In the film's elliptical, time-jangled first 40 minutes, Asano imagines a few other deaths for himself, crosses the path of two bickering sisters, and gets involved in the shooting of two visiting Yakuza. In the film's more placid midsection, Asano and one of the sisters (Sinitta Boonyasak) hole up in a cottage near the water, where her disgusting inattention to housekeeping drives the naturally reticent Asano into near-catatonia. Then things get crazy again, as crime and romance converge, and Japanese cult director Takashi Miike shows up as the ringleader of a trio of clumsy hit men.

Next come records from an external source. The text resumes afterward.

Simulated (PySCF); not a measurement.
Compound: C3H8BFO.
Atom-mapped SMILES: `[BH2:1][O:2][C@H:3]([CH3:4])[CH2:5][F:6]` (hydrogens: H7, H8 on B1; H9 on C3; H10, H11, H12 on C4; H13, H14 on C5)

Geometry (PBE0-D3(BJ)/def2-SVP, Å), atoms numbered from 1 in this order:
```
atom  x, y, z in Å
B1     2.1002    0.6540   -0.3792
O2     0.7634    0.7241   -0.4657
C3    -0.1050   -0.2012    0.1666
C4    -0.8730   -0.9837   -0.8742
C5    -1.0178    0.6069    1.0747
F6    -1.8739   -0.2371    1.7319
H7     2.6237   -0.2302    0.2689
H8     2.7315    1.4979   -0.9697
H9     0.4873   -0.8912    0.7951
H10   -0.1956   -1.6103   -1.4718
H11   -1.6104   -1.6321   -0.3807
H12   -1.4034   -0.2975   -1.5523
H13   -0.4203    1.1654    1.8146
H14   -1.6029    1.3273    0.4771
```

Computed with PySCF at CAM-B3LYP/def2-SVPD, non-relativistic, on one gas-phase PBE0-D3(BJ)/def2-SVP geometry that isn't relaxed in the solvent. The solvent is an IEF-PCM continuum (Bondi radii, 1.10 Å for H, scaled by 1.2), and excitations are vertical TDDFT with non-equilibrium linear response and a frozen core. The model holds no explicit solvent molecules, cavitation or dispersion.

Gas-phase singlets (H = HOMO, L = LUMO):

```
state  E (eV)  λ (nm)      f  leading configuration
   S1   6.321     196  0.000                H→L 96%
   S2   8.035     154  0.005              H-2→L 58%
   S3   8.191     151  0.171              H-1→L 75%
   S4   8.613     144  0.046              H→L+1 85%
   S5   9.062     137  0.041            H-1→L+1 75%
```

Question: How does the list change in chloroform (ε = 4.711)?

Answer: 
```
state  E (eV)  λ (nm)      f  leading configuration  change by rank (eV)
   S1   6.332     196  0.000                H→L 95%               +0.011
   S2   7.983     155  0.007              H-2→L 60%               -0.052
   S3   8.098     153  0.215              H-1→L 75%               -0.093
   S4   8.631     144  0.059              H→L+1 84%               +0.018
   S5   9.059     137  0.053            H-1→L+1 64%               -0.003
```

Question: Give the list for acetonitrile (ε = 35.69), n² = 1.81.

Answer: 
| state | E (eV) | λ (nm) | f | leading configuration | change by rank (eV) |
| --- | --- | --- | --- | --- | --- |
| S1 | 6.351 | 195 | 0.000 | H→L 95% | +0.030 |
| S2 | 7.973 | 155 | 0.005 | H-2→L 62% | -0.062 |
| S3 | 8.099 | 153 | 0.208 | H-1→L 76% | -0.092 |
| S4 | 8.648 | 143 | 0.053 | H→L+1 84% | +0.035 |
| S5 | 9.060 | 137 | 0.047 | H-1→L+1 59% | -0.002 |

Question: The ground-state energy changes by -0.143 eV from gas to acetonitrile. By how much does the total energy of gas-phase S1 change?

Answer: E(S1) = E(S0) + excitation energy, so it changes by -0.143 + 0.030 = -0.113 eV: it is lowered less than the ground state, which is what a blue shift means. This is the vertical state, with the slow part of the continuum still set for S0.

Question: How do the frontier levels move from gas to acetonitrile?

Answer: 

Director Pen-Ek Ratanaruang collaborated on Last Life with Thai novelist Prabda Yoon, as well as Wong Kar-Wai's cinematographer/partner Christopher Doyle, who has a way of lighting people and rooms to look like singed glass, or one of Monet's foggier paintings. Together, they make the real so vivid that it becomes surreal. They linger on reflections in a rain-streaked window, the eerie beauty of a brackish aquarium, and the way wallpaper patterns, rusty cars, and bloody knives all resemble a lizard's skin. In Last Life's tour-de-force centerpiece, the filmmakers have Boonyasak's bungalow clean itself, in a seamlessly magical special-effects sequence that encapsulates the movie's dopey haze.
That pitch, halfway between spare naturalism and sheer fantasy, is Last Life In The Universe's selling point and stumbling block. It's hard to know what's really happening in the movie versus what's merely running through the characters' heads, and the poignant final shot muddies the picture even more, raising the question of just when (or if) the story jumps from real to imaginary. But Pen-Ek's drifting style is perfect for showing how loneliness can have an almost mythical power, as stricken souls move from talking to themselves to imagining every minute gesture as something intensely dramatic.